England arrived at their Mexico City hotel this week to a reception that would have made a League Two away trip look like a homecoming parade. The team was booed—not by opposing fans, but by hotel staff and locals who apparently did not receive the memo about professional courtesy. This is what happens when you show up in someone else’s backyard expecting a warm welcome while wearing the jersey of a nation that has spent centuries showing up in other people’s backyards.

But the booing was merely the appetizer. England’s actual menu of pre-match concerns reads like a fever dream written by a paranoid football manager on his third espresso.
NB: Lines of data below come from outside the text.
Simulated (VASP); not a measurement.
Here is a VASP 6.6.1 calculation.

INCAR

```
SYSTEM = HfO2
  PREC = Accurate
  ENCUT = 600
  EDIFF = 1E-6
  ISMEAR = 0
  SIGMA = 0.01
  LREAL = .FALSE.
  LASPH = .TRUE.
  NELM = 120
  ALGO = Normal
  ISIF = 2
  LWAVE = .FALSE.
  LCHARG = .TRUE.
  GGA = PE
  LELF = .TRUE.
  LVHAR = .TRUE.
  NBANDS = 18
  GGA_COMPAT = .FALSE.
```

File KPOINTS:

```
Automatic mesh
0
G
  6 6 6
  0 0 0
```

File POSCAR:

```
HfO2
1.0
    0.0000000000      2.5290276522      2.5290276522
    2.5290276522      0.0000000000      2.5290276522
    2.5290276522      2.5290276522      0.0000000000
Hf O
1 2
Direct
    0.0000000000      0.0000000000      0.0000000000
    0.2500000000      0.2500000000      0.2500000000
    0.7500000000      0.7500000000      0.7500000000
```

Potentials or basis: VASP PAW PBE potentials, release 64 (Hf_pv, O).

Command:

First, there is the lightning situation. Mexico City sits at 2,250 metres above sea level, where the sky apparently has opinions about foreign football teams. The coaching staff is now genuinely worried about electrical storms during training. They have contingency plans for contingency plans. One imagines Gareth Southgate checking the weather app every seventeen seconds, wondering if the universe is trying to tell him something.

Then came the spying allegations. Someone—and the specificity here is delicious—claimed that opposition scouts had infiltrated the stands during previous matches. Not just watching. Infiltrating. This transformed a routine scouting operation into an international incident worthy of a John le Carré novel, except the spies were probably just taking notes on a clipboard like they do at every professional match on earth.

The hotel drama, the meteorological anxiety, the phantom espionage ring—it is as if England’s World Cup preparation has become a Netflix limited series nobody asked for. At some point, you have to wonder whether the real opponent is Mexico or simply the chaos of existing in public while trying to play football.